They do/might but adding all that empty space in the desktop version of Firefox is quite pointless, considering that it has a mobile version.

I get that there are people with Surfaces and whatever. There are also people with 30" screens. A mobile UI that fits a phone's screen but not a tablet's is considered poorly-designed. It's high time we acknowledge the same thing is true on non-mobile systems.

That being said, things are not as easy to fix as they seem. Paddings have been getting bigger as the use of contrast in UI designs has decreased, and as UI elements have gone increasingly fatter. Without either of these visual cues, the only way to "isolate" pieces of information is by keeping it apart from other pieces of information -- i.e. by whitespace. If you just took one of these interfaces and reduced all padding values by 50%, you would get sane spacing, but the whole thing would be a jumbled, unreadable mess.

(Edit: obviously, adding some visual cues like borders, if not full-on 3D frames, or at least using colours that people over 30 can differentiate on a cheap monitor in a well-lit room, does fix the readability issues, but it also gets you burnt at the design stake for being a heretic so ¯\_(ツ)_/¯ )

1 comments

having some padding is nice to have a spot to 'grab' when you want to move windows around. Firefox chrome has gotten so small its a hard to find a 'safe' place to grab.
> Firefox chrome has gotten so small its a hard to find a 'safe' place to grab.

That might suggest that having no titlebars on systems that can display more than one window at a time isn't the best idea, either ;-)

The lack of vertical space on modern 16:9 screens makes them do that. You can make it 9:16 by rotating it 90°, but it isn't common so the default is no bar. Keyboard-oriented browsers often go further than that, offering just a plain page with little to no visible controls.
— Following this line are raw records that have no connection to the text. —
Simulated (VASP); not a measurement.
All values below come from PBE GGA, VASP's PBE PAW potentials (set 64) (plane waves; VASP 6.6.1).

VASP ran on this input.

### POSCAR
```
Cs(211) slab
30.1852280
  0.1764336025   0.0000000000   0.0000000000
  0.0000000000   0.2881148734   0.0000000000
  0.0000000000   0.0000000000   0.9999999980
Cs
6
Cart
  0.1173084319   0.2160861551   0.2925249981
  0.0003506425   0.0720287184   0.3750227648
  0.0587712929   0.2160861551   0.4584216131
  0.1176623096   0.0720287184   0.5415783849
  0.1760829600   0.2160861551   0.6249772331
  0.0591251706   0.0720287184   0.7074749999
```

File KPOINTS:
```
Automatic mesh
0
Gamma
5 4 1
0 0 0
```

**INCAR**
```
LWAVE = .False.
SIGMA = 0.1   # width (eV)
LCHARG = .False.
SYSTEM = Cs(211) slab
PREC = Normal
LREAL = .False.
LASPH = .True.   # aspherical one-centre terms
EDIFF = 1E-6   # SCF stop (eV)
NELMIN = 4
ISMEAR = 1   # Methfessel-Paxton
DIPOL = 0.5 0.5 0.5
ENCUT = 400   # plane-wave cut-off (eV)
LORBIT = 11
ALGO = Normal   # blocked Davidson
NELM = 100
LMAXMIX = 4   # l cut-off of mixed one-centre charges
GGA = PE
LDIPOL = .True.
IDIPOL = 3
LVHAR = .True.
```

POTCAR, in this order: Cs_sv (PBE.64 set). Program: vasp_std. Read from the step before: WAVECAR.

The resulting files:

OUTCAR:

Anyway, at least you can easily turn the title bar back on.

I know this was the original argument 10+ years ago when this trend started, but it has long stopped any sense. Firefox' tab bar is now 48px. If you add in the insane padding of the address and search boxes, that's practically the same size -- if not thicker -- than the old titlebar + tab bar + address bar combo. No space has been saved in this manner for years now.
yeah - the huge chunk of space between 'home' and the address field is just wasted..It's plenty big enough to shrink it a bit and add some 'outside' padding to the ends of the bar.
I'd be happier if there was just more padding on the 'ends' of the address bar, and less padding 'internal' to it. The space between 'home' and address bar would be a lot more useful if it was split between the to ends and gave you someplace to grab.
yeah. I'm blind as a bat, so I only get 1 window per monitor anyway - so the extra space wouldn't be an issue.

P.S. Am I the only one losing the fight with smaller pixels? As monitors get higher res, I keep having to increase the font size to be able to read them. Even on 4K, twenty-mumble inch monitors, I can only get one 'visible' window at a time.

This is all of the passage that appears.